In short, although an Israeli preventive strike would be a high-risk endeavor carrying a potential for escalation in the Levant or the Gulf, it would not be the apocalyptic event some foresee. And the United States could take several steps to mitigate these risks without appearing complicit in Israel’s decision to attack. The very act of taking precautionary measures to lessen the impact of a strike, moreover, would enhance the credibility of Israeli military threats and bolster the P5+1’s ongoing nuclear diplomacy. Less clear, however, is whether a strike would prompt Tehran to expel inspectors, withdraw from the NPT, and pursue a crash program—overt or clandestine. And whether enhanced international efforts to disrupt Iran’s procurement of special materials and technologies would succeed in preventing the rebuilding of its nuclear infrastructure remains an unknown.

Clifford D. May, National Review: The president of the hawkish and neoconservative-dominated Foundation for Defense of Democracies (FDD) makes clear his obsession with Iran, which he calls “the single most important strategic threat facing the U.S. — hands down” (eat your heart out China!) in an article overwhelmingly implying that the U.S. should arm and aid Syria’s opposition forces mainly because doing so would weaken Iran:

Those facing Assad’s guns are not asking us to put boots on the ground. What they do want are the means to defend themselves, secure communications technology, and a limited number of other assets that will give them a fighting chance — though no guarantees. Providing such assistance will give us a fighting chance to influence the opposition now and the post-Assad environment later — though no guarantees.

The alternative is to stay on the sidelines, leaving the opposition to the tender mercies of Assad and his patrons in Tehran who are supplying weapons, advisers, and more. They grasp that the Battle of Syria is hugely consequential. They know that the fall of Assad would be a major blow to them. By the same token, it will be a major blow to the West if, despite Washington’s pronouncements and posturing, Khamenei, with assistance from the Kremlin, rescues and restores his most valued Arab bridgehead. And should Khamenei move from that victory to the production of nuclear weapons, we’re in for a very rough 21st century.
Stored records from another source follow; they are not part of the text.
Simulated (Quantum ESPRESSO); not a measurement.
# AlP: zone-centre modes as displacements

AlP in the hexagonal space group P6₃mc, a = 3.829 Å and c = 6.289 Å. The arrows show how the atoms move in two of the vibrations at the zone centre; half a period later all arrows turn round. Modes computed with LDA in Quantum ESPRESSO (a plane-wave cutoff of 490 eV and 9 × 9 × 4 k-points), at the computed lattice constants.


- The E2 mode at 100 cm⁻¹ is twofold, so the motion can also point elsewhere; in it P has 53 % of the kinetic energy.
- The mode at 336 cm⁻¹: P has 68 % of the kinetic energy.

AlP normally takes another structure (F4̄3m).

Henry Kissinger meanwhile argues that U.S. intervention in Syria could harm U.S. interests.

President Barak Obama (New York Times report): David Sanger writes that while Obama was allegedly fervently pursuing diplomacy with Iran, he was secretly accelerating a cyberwar that began with the George W. Bush administration:

Mr. Obama decided to accelerate the attacks — begun in the Bush administration and code-named Olympic Games — even after an element of the program accidentally became public in the summer of 2010 because of a programming error that allowed it to escape Iran’s Natanz plant and sent it around the world on the Internet. Computer security experts who began studying the worm, which had been developed by the United States and Israel, gave it a name: Stuxnet.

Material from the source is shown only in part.